3) Radev is a party machine of ONE: his political project has no institutional depth. He's at the peak of his personal brand with zero machine underneath him. Bulgarian political history is littered with exactly this pattern: NDSV (42.7% in 2001 → gone), GERB as a personal vehicle that peaked and now survives on inertia, ITN (first political force in July 2021, ~1% now). Personalist projects in Bulgaria have a half-life of one to two electoral cycles.

4) Hungary 2010 vs Bulgaria 2026 are in opposite geopolitical moments.

In 2010, the EU was weak, absorbed by the eurozone crisis, with no tools to discipline a member state drifting authoritarian. The rule-of-law conditionality mechanism, Article 7, the frozen funds toolkit - none of it existed or was operational. Brussels basically watched Orban consolidate for a decade before doing anything.

By 2026, all of those tools exist and have been used. Hungary has billions in frozen EU funds. The "Orbán model" is empirically in decline at the exact moment someone is being accused of imitating it.

5) RUSSIA IS BROKE

Orban's pro-Russia tilt worked partly because Moscow could actually offer him juice. In 2026, Russia is draining its sovereign wealth fund to keep the war going, its gold reserves are being tapped, and it has nothing to hand out anymore. Being a Moscow-friendly leader in 2026 gets you rhetoric and domestic propaganda benefits, but not the material goodies that let Orbán deliver to his base. Radev can posture; he can't be paid. So any pro-Russian talk would be for domestic consumption only, it will not impact the EU.

Bottom line: expect a bumpy, coalition-dependent prime minister or the man behind one, running a government (assuming one is formed) that will rhetorically flirt with "balance" and "neutrality," pick domestic fights with pro-European parties, while keep cashing EU cheques.

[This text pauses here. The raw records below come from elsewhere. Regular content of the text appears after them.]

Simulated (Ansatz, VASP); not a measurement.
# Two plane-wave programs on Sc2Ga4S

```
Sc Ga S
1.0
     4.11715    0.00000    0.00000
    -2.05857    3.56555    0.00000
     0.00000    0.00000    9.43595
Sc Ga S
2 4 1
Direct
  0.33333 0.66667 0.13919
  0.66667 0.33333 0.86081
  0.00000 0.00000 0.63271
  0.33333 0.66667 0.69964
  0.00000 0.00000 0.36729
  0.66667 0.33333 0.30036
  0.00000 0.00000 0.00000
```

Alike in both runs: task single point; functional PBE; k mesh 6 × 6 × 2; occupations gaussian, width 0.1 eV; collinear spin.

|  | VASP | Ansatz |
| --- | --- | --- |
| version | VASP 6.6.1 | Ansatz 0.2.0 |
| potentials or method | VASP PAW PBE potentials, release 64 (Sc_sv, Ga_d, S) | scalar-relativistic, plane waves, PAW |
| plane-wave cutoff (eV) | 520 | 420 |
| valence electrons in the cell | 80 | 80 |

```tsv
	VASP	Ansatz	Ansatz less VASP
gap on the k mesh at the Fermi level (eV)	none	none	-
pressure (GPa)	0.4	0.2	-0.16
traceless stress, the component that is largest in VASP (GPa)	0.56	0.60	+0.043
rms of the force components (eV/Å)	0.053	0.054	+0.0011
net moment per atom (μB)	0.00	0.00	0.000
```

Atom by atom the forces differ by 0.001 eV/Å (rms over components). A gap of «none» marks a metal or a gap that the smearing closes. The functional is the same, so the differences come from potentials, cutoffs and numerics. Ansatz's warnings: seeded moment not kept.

Annoying, corrosive, bad for the anti-corruption agenda in the country - but structurally incapable of becoming a Bulgarian Orbán, because the majority, the institutional runway, the party machine, the external constraints, and the patron state are all wrong.

I get it that the lazy "new Orbán" headline sells clicks, but "journalists" and "analysts" should do better.